To be honest, we’re a little torn about writing this article. On one hand, we would love for this place to remain a secret blue hideaway. But on the other hand, if anything we write on this blog is able to make even one person’s vacation better, we’re happy. And so we’ll tell you exactly how to get to a place that Jen loved even more than tubing – Blue Lagoon Three.
As soon as you walk into Vang Vieng, you will undoubtedly be hounded by tuk tuk drivers and tour agency billboards screaming at you to head to Blue Lagoon – which in reality means Blue Lagoon One. But, unless you want to share an over-glamourized pond with neon hiking gear-clad Korean tour groups, throngs of backpackers splashing away their hangovers and everyone else under the sun, skip it.
Yup, forget about the one everyone goes to and instead, brave the Laos heat for a ride out to the hidden oasis known as Blue Lagoon 3. Your reward for looking beyond the flock is a clear natural pool of water so blue and so clean, you could probably drink from it. That’s because it is entirely sourced from an underground spring that feeds it from below. On top of that, it’s isolated and sits at base of a magnificent limestone mountain that bursts out of the ground and flies straight up into the sky. And by isolated, we mean it’s far enough from civilization that it’s almost entirely EMPTY. During our two hours there, two different cars with locals arrived at separate intervals, only to stay for 20 minutes and leave, so the lagoon was our own little paradise to enjoy practically all to ourselves. Try to get out before 11:45AM though, unless you’re okay with sharing it with a gaggle of giggly kiddies who are back from their day at school. Or stay for the water fights, whatever floats your boat….er, tube.
In addition to tractor tubes for you to get your lazy float on, there’s two massive bamboo rafts to float around and enjoy some dives, drinks (yes, they sell beer & beverages!) or sunbathing. On one side, there’s a diving platform and a zipline that throws you right into the middle of the pool. And if you’re really looking for some adventure, sign up for their zipline course that starts from the pool and flings you through the trees between the pool and the resident karst.
You can hire a tuk tuk to take you out there, but keep in the mind that the price will be jacked up, considering it’s an extra 14km past the disgustingly popular Blue Lagoon One. We rented a simple semi-automatic scooter, but in hindset, we wish we had rented either a dirtbike or one of those badass-looking ATV buggies for hire. Though its completely doable by scooter, the road past Blue Lagoon One is bone-jarringly rough and unpaid. You might have doubts, you might want to turn back, but there are plenty of signs along the way urging you to “KEEP GOING,” and believe us when we say it’s absolutely WORTH IT.
- After crossing the bridge (10,000 LAK admission return trip per person if on a motorcycle), you’ll come to a three-way intersection. Take a gander at this tourist map on your right and spot Blue Lagoon 3 in the lower left hand corner of the map. Follow the paved road.
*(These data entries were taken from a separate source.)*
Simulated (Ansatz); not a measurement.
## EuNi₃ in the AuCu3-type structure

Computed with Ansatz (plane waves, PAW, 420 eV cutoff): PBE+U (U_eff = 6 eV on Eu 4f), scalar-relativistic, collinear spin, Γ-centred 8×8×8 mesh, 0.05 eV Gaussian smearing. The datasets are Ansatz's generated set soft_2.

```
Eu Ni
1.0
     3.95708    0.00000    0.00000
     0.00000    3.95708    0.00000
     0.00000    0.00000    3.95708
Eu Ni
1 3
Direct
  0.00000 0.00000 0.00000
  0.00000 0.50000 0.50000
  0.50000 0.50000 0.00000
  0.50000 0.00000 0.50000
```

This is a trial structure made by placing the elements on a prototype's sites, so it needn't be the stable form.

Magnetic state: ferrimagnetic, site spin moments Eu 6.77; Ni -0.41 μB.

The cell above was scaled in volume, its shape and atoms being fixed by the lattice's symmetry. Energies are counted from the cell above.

2. At the three-way intersection with the Blue Lagoon sign, DO NOT TURN RIGHT. Keep going straight. The road becomes unpaved just a few hundred meters later. Don’t panic and keep going. Follow the signs that guide you to “NANG OUA KHIAM CAVE”. NOTE, that is not your final destination.
3. At this three-way intersection, turn right and keep going.
4. Turn left at this sign.
5. Turn left at this sign.
6. The final direction: Turn left. DO NOT go straight, since that is not to the lagoon, though the gatekeeper may mislead you into paying for it anyways.
*Make sure you have at least half a tank before you leave! There’s one legit gas station half-way there selling quality gas at the market price. If you miss it and are running dangerously low, many of the locals sell homebrewed gasoline out of their shacks (it won’t be obvious, just stop and ask). Though, it’s lower quality and is sold at double the rate of the gas stations.